During her appearance, Harris made news by announcing that she supports initiating impeachment proceedings. “I believe Congress should take the steps towards impeachment,” she said. “I think we have very good reason to believe that there is an investigation that has been conducted which has produced evidence that tells us that this president and his administration engaged in obstruction of justice.”

Harris hedged a bit by stating she is a “realist,” noting that impeachment is dead on arrival in the Republican-held Senate. “We have to be realistic about what might be the end result, but that doesn’t mean the process should not take hold.”

But the first candidate to come out in favor of impeachment, Warren, forcefully reiterated her call for Democrats to pursue it no matter what the political realities are. If lawmakers want to be on record upholding the president’s conduct, said Warren, “then they should have to take that vote and live with it for the rest of their lives.”

“There is no political inconvenience exception to the United States Constitution,” said Warren to applause. “This is not about politics. This is about principle. This is about what kind of a democracy we have.”

Other candidates acknowledged the gravity of Mueller’s findings but tossed varying degrees of cold water on Warren’s heated impeachment pitch—most notably Sanders.

“If for the next year, year and a half, going right into the heart of the election, all that the Congress is talking about is impeaching Trump and Trump, Trump, Trump, and Mueller, Mueller, Mueller, and we’re not talking about health care, we’re not talking about raising the minimum wage to a living wage, we’re not talking about combating climate change, we’re not talking about sexism and racism and homophobia, and all of the issues that concern ordinary Americans, what I worry about is that works to Trump’s advantage,” said Sanders.

“At the end of the day, what is most important to me is to see that Donald Trump is not re-elected president, and I intend to do everything I can to make sure that doesn’t happen,” he added.

Sen. Amy Klobuchar (D-MN) argued Trump should be held accountable for what Mueller found but said the Senate is the jury for impeachment, “so I am not going to predispose things.”

Pete Buttigieg, who filled the final town hall slot, tried to offer a middle ground. “He’s made it pretty clear that he deserves impeachment,” said the mayor of South Bend, Indiana, of Trump. But Buttigieg said he views his task in 2020 as sending Trumpism to the “dustbin of history” and argued “there’s no more decisive way to do that… than to have just an absolute thumping at the ballot box for what that represents.”
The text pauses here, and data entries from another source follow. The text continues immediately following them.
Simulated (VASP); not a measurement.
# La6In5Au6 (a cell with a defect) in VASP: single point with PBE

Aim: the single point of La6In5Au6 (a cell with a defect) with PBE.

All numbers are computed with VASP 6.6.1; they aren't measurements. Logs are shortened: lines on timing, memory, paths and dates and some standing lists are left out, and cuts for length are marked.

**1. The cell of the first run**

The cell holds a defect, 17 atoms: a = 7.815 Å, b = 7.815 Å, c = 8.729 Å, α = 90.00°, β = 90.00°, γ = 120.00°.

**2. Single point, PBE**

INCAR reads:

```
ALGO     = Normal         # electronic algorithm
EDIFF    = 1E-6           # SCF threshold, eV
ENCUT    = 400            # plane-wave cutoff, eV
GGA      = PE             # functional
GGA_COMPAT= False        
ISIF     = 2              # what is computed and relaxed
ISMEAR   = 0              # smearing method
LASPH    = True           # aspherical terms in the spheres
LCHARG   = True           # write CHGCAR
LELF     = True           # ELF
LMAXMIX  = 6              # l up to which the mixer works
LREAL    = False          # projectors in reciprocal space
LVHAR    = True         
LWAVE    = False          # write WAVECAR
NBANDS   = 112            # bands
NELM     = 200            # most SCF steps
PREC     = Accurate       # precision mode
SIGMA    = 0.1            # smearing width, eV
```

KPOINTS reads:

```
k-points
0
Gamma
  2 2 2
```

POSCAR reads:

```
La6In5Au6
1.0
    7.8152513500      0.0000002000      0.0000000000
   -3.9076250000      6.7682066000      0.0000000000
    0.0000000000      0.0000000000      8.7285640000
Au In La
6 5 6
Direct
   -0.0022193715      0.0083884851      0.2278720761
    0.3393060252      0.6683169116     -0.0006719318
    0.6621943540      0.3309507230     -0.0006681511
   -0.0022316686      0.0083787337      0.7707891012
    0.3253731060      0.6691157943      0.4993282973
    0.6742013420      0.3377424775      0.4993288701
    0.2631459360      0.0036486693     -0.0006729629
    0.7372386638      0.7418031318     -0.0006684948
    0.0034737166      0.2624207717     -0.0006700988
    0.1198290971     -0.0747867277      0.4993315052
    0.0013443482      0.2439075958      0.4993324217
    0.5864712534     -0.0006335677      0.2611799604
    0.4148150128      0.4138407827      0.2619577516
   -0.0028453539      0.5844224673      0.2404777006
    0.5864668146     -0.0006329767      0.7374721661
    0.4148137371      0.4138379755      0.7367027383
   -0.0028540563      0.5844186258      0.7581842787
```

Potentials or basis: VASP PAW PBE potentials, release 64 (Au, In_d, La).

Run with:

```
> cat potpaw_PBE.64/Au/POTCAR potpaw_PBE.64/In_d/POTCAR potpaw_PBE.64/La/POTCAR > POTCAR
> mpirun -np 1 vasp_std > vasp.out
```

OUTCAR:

Earlier on Monday, Democrats’ impeachment dilemma played out among lawmakers during a conference call convened by Speaker Nancy Pelosi (D-CA) for House members to debate the post-Mueller path forward.

On Friday, Pelosi’s deputy, Majority Leader Steny Hoyer (D-MD), drew criticism for saying Democrats shouldn’t pursue impeachment, while progressive upstarts like Rep. Alexandria Ocasio-Cortez (D-NY) took the Mueller report as reason to sign onto impeachment efforts.

Those divisions persisted on the phone call, with some Democrats favoring moving toward impeachment, purple-district freshmen raising concerns about the political ramifications, and others pushing the new middle ground of a resolution to formally censure the president, reported The New York Times.

One Democratic lawmaker told The Daily Beast that most of the caucus was in favor of the wait-and-see approach. “The loudest voices in the caucus,” they said, “don’t reflect where most of us are.”